04 Model Interpretation & Explanation¶
This notebook in Week 4 focuses on interpreting the results of our anomaly detection pipeline using Isolation Forest and HDBSCAN clustering. Building on the outputs of Notebooks 01-03, we draw behavioural insights and visual inferences from the models, without introducing new code logic. The focus here lies in understanding what the models reveal about the signal: its structure, its irregularities, and its interpretive value for real-world applications.
Step 1 - Summary of the Pipeline¶
The ReCoDE exemplar pipeline follows a modular structure:
- Data Preparation: Load and verify the InternalBleeding14 time series dataset.

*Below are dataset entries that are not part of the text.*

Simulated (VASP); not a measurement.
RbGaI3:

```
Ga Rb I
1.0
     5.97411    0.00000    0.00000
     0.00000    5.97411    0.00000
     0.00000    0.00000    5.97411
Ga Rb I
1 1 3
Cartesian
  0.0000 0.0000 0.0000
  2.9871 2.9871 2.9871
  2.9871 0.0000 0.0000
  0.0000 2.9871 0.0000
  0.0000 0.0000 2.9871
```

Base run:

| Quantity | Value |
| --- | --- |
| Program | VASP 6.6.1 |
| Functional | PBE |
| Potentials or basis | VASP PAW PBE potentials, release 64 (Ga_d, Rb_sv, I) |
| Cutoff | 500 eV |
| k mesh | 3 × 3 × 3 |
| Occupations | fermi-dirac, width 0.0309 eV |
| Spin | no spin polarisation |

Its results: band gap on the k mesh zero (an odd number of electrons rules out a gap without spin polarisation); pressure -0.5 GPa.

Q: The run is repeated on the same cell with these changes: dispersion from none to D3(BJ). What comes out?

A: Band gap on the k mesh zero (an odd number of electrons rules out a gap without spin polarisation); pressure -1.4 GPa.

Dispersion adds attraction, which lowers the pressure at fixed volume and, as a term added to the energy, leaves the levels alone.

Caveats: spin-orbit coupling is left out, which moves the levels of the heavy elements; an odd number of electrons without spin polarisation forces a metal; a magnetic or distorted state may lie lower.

- Preprocessing: Apply MinMaxScaler to normalise signal values between 0 and 1.
- Isolation Forest: Detect anomalies using unsupervised tree-based scoring (5% contamination).
- PCA Transformation: Reduce data dimensionality to a single component.
- HDBSCAN Clustering: Discover latent behavioural clusters and noise points.
- Visualisation: Overlay plots to reveal anomaly distribution and cluster structures.
Step 2 - Model Assumptions¶
- The time series displays periodic behaviour with sporadic anomalies.
- Anomalies are rare and sparsely distributed.
- PCA captures meaningful signal variance in a single component.
- HDBSCAN does not require a pre-set number of clusters.
- Cluster
-1
(noise) may indicate either outliers or weak patterning.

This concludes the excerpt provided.